28 December 2008

A History Lesson from Cuba: The PIC

Members of the Party: the Independents of Color. Photo: © Gloria Rolando, 2001.

Cuba marks centennial of Independent Party of Color
By Mike Taber / December 29, 2008

Two presentations on little-known history of party that championed black rights in Cuba in early 1900s

The story of the Independent Party of Color (PIC) in Cuba, from its founding in 1908 to the massacre in 1912 of more than 3,000 of its black and mulatto members and supporters, is a chapter of history largely unknown within Cuba and abroad.

Knowledge of the PIC and the 1912 massacre was buried by the various capitalist regimes in Cuba between then and 1958. Even after the Cuban Revolution’s triumph in 1959, these events remained little-known.

The story of the Independent Party of Color is intertwined with the legacy and reality of racism in Cuba. The 1959 revolution eliminated all legal forms of discrimination, including Jim Crow practices imposed on Cuba during the U.S. military occupation following 1898. And by eliminating the source of institutionalized racism—capitalism—it opened the door to unprecedented gains by blacks and mulattos and their fuller integration into all aspects of Cuban society.

But many deep-rooted prejudices nonetheless remained. With the collapse in 1990-91 of the Soviet and Eastern European regimes, Cuba lost 85 percent of its foreign trade. Cuba’s increased exposure to the world capitalist market and the economic measures the government had to take in response to this crisis have led to increased inequalities, leading to the reinforcing of racial prejudices that had long been diminishing.

The decision last year by the Communist Party of Cuba to establish a commission to commemorate the 100th anniversary of the PIC’s founding was thus of great importance, not just in rescuing this historical chapter from oblivion, but as part of addressing the challenge of combating the legacy of racism today.

The commission’s president is Fernando Martínez Heredia, a noted Marxist author and essayist and winner of the 2006 National Social Sciences Award. Other members include Digna Castañeda Fuertes, professor of Caribbean studies at the University of Havana; Marta Cordies Jackson, director of the Fernando Ortiz African Cultural Center; Eusebio Leal, official historian of Havana; Rogelio Martínez Fure, National Folkloric Ensemble of Cuba; author and poet Nancy Morejón; Leida Oquendo, the commission’s executive secretary and a member of the Cuban Academy of Sciences; veteran journalist Marta Rojas; and filmmaker Gloria Rolando.

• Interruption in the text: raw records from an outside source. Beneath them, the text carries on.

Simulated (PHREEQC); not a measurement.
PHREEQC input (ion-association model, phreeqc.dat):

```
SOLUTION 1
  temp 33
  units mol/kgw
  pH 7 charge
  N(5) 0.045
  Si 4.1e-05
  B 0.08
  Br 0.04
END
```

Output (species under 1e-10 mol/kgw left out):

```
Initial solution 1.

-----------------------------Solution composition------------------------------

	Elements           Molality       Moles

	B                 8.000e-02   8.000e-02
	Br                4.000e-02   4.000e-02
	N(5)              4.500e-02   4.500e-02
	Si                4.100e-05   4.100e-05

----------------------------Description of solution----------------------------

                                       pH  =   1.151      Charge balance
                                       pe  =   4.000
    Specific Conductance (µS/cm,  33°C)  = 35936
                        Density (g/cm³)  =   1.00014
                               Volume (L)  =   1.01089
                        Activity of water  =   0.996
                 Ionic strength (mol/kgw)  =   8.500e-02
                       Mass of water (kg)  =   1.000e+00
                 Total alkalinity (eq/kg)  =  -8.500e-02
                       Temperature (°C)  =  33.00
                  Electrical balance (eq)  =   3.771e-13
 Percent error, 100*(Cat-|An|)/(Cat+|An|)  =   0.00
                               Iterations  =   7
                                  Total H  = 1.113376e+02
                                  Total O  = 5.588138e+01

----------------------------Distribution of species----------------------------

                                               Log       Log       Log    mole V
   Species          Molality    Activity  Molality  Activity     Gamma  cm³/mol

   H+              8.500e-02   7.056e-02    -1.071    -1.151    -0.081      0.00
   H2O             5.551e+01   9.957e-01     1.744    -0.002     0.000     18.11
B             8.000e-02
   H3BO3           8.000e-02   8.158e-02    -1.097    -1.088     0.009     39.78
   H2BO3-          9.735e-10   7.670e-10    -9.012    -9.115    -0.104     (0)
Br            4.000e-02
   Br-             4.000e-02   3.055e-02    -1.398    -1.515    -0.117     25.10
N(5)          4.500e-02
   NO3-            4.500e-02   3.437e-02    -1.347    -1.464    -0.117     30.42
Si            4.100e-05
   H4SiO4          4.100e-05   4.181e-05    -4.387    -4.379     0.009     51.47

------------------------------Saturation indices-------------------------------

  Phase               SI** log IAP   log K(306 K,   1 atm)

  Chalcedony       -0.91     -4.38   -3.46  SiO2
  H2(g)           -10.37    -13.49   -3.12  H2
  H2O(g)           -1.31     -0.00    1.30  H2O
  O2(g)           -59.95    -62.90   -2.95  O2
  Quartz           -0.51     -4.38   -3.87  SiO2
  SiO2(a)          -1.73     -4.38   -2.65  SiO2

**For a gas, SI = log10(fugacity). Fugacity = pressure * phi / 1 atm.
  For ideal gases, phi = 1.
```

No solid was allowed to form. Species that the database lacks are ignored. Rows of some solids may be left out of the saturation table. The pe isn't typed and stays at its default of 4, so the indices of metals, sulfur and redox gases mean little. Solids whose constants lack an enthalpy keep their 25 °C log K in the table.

Below are major excerpts from presentations to two events organized by the commission this year, reviewing the history of the PIC and its importance for today. The first, titled “Social Diversity Is Not a Weakness of the Nation, but Rather a Very Important Example of its Richness,” was given by Fernando Martínez Heredia at the opening session of the commission’s work on January 14. The second, titled “Preserving Memory,” was given by Miguel Barnet on August 7 to a meeting in Havana commemorating the 100th anniversary of the PIC’s founding. Miguel Barnet is president of the Union of Writers and Artists of Cuba (UNEAC) and author of Biography of a Runaway Slave.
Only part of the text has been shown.